Web Scraping Static Paging
Static paging is a classic data pagination technique where every page constains a slice of the dataset. In other words, the data is split into chunks and each URL accesses a specific chunk.
This paging is great for web scraping as it allows to retrieve all pages concurrently. In other words, we can get pages 1,2,3,4,5 at the same time if we know their URLs.
It's called static paging as each slice of the results is a static page/URL. Here are some common URL patterns used in static paging:
- example.com/data?page=1
- example.com/data/page/1
- example.com/data?offset=10
- example.com/data?offset=10&limit=10
- example.com/data?start=10&end=20
While the underlying backend can be different when it comes to scraping we can approach all of these static paging types the same way. Let's take a look at some real examples.
Real Life Example
For this example let's take a look at product paging on web-scraping.dev/products
We can identify that it's a static pagination by the navigation at the bottom of the page. We can see links to other pages as well as some metadata about the total paging dataset.

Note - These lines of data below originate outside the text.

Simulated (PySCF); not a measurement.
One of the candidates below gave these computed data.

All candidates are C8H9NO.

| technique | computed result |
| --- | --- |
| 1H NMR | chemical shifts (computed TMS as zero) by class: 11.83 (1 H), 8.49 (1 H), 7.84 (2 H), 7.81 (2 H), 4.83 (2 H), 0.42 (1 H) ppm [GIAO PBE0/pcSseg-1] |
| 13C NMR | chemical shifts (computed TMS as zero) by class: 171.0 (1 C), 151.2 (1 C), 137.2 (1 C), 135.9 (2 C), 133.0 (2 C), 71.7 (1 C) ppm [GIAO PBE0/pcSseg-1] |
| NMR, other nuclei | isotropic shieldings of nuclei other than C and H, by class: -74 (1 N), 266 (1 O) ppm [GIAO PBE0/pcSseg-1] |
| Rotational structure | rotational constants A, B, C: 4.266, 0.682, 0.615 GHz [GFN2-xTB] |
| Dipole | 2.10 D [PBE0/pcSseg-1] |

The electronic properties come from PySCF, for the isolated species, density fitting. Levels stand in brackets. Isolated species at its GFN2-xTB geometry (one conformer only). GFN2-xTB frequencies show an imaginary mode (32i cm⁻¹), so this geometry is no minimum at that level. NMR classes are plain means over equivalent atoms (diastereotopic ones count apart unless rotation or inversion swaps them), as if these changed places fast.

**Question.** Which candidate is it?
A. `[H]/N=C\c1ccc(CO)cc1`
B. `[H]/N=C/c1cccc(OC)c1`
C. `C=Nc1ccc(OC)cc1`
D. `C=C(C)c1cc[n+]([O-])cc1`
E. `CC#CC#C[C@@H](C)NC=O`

This navigation information provides all of the information we need to scrape the paged dataset:
- The
page=
url parameter is responsible for page number. e.g.web-scraping.dev/products?page=2
- There are 5-6 pages in total
- There are 26 results
So to scrape this we can employ a simple scraping algorithm:
- Retrieve the first page
- Find the results on the first page
- Find the total result count or other page urls
- Scrape other pages in a loop
Here's simple code that implements this pagination scraping logic:
from scrapfly import ScrapflyClient, ScrapeConfig
client = ScrapflyClient(key="YOUR SCRAPFLY KEY")
# 1. Get first pagination page
html_result = client.scrape(ScrapeConfig(url="https://web-scraping.dev/products"))
# 2. extract other page urls
other_page_urls = html_result.selector.css(".paging>a::attr(href)").getall()
product_urls = html_result.selector.css(".product h3 a::attr(href)").getall()
print(f"found {len(other_page_urls)} other pages")
# 3. scrape other pagination pages
for url in other_page_urls:
result = client.scrape(ScrapeConfig(url))
product_urls.extend(result.selector.css(".product h3 a::attr(href)").getall())
print(product_urls)
[
"https://web-scraping.dev/product/1",
"https://web-scraping.dev/product/2",
"https://web-scraping.dev/product/3",
"https://web-scraping.dev/product/4",
"https://web-scraping.dev/product/5",
...,
]
import { ScrapflyClient, ScrapeConfig } from 'scrapfly-sdk';
import cheerio from 'cheerio';
const client = new ScrapflyClient({ key: "YOUR SCRAPFLY KEY" });
// 1. Get HTML page for the csrf token
const firstPageResult = await client.scrape(
new ScrapeConfig({ url: 'https://web-scraping.dev/products' }),
);
// 2. extract other page urls and product urls
let selector = cheerio.load(firstPageResult.result.content);
let otherPages = selector(".paging>a").map((i, el) => el.attribs['href']).get();
let productUrls = selector(".product h3 a").map((i, el) => el.attribs['href']).get();
console.log(`found ${otherPages.length} pages`);
// 3. scrape other pagination pages
for (let url of otherPages) {
let result = await client.scrape(
new ScrapeConfig({ url }),
);
// parse other pages just the first one
}
# 1. Get first pagination page
import httpx # or requests
first_page_response = httpx.get(url="https://web-scraping.dev/products")
# 2. extract other page urls
# using parsel
from parsel import Selector
selector = Selector(text=first_page_response.text)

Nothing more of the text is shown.